Evaluate LTO, CGU=1, Profile-Guided Optimization (PGO) and LLVM BOLT #834

zamazan4ik · 2023-10-19T23:09:27Z

Hi!

Recently I checked Profile-Guided Optimization (PGO) improvements on multiple projects. The results are here. E.g. PGO helps with optimizing Envoyproxy. According to the multiple tests, PGO can help with improving performance in many other cases. That's why I think trying to optimize the Quilkin with PGO can be a good idea.

Codegen units (CGU) setting to 1 and enabling LTO also can help with optimizing Quilkin performance due to possibly more aggressive inlining (and could help with reducing the binary size).

I can suggest the following action points:

Perform PGO benchmarks on Quilkin. And if it shows improvements - add a note about possible improvements in Quilkin performance with PGO.
Providing an easier way (e.g. a build option) to build scripts with PGO can be helpful for the end-users and maintainers since they will be able to optimize Quilkin according to their own workloads.
Optimize pre-built binaries

Maybe testing Post-Link Optimization techniques (like LLVM BOLT) would be interesting too (Clang and Rustc already use BOLT as an addition to PGO) but I recommend starting from the usual PGO.

For the Rust projects, I recommend starting experimenting with PGO with cargo-pgo.

Here are some examples of how PGO optimization is integrated in other projects:

Rustc: a CI script for the multi-stage build
GCC:
- Official docs, section "Building with profile feedback" (even AutoFDO build is supported)
- A part in a "wonderful" configure script
Clang: Docs
Python:
- CPython: README
- Pyston: README
Go: Bash script
V8: Bazel flag
ChakraCore: Scripts
Chromium: Script
Firefox: Docs
- Thunderbird has PGO support too
PHP - Makefile command and old Centminmod scripts
MySQL: CMake script
YugabyteDB: GitHub commit
FoundationDB: Script
Zstd: Makefile
Foot: Scripts
Windows Terminal: GitHub PR
Pydantic-core: GitHub PR
file.d: GitHub PR
OceanBase: CMake flag

I have already tried to perform PGO tests on my machine but met a bug (more details in #833). I think we can wait before the fix or execute the benchmark somehow else (e.g. with iperf).

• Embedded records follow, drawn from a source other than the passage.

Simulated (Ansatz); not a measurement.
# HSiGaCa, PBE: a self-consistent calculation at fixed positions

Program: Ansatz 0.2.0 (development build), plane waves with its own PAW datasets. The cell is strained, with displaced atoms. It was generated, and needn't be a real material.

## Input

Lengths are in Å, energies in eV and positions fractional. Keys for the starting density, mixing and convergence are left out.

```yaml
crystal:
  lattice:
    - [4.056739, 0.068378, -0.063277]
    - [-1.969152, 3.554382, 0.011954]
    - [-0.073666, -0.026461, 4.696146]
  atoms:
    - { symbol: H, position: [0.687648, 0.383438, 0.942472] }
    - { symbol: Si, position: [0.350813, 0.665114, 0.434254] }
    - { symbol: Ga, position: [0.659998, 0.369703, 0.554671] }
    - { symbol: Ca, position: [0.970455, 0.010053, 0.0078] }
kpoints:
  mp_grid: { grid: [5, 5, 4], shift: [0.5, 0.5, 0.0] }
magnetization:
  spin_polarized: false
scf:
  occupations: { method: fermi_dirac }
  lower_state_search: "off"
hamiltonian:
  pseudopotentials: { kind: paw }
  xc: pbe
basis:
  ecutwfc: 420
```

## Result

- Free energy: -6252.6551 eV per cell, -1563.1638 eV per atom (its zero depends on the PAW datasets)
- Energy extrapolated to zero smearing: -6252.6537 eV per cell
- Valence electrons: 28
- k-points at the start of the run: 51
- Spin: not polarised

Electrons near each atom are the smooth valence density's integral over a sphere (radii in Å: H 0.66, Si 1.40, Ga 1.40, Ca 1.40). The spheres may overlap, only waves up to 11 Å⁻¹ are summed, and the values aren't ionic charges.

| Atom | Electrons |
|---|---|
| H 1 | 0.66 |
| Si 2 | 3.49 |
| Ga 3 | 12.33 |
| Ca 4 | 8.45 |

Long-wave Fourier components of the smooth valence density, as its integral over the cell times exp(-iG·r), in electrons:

The text was updated successfully, but these errors were encountered:

XAMPPRocky · 2023-10-20T06:52:36Z

Thank you for your issue! I definitely agree with adding it as Quilkin is nearly entirely CPU bound from send_to and recv_from, so the more we can optimize are the CPU time, the more clients a single proxy can handle. FWIW I've mostly been using fortio for benchmarking. Mostly with flamegraphs but you could also use perf. I've never managed to get iperf working because it requires UDP and TCP where as fortio only needs UDP.

Server

fortio udp-echo

Quilkin

cargo run --release -- proxy --to 127.0.0.1:8078

Client

fortio load -c 3000 -qps 1000000 udp://127.0.0.1:7777/

zamazan4ik · 2023-10-20T09:56:53Z

@XAMPPRocky I just tried your instructions above and on my Linux machines nothing happens - fortio does not generate the test load. Also, quilkin does not react properly on CTRL+C in the terminal:

taskset -c 0 target/release/quilkin proxy --to '127.0.0.1:8078'
2023-10-20T09:50:41.791435Z  INFO quilkin::cli: src/cli.rs: Starting Quilkin version="0.8.0-dev" commit="aeb2871bbfa7144cc007a10afa3300f1f6ae1815"
2023-10-20T09:50:41.791571Z  INFO quilkin::cli::admin: src/cli/admin.rs: Starting admin endpoint address=[::]:8000
2023-10-20T09:50:41.791741Z  INFO quilkin::cli::proxy: src/cli/proxy.rs: Starting port=7777 proxy_id="fedora"
2023-10-20T09:50:41.791830Z  INFO quilkin::cli::proxy: src/cli/proxy.rs: Quilkin is ready
^C2023-10-20T09:53:50.908715Z  INFO quilkin::cli: src/cli.rs: shutting down from signal signal=SIGINT
2023-10-20T09:53:50.908821Z  INFO quilkin::cli::proxy: src/cli/proxy.rs: waiting for active sessions to expire sessions=996
^C^C^C^C^C^C^C[1]    163477 killed     taskset -c 0 target/release/quilkin proxy --to '127.0.0.1:8078'

And the only option to close it is SIGKILL. Fortio instances are started exactly as you wrote above. Did I just miss something obvious?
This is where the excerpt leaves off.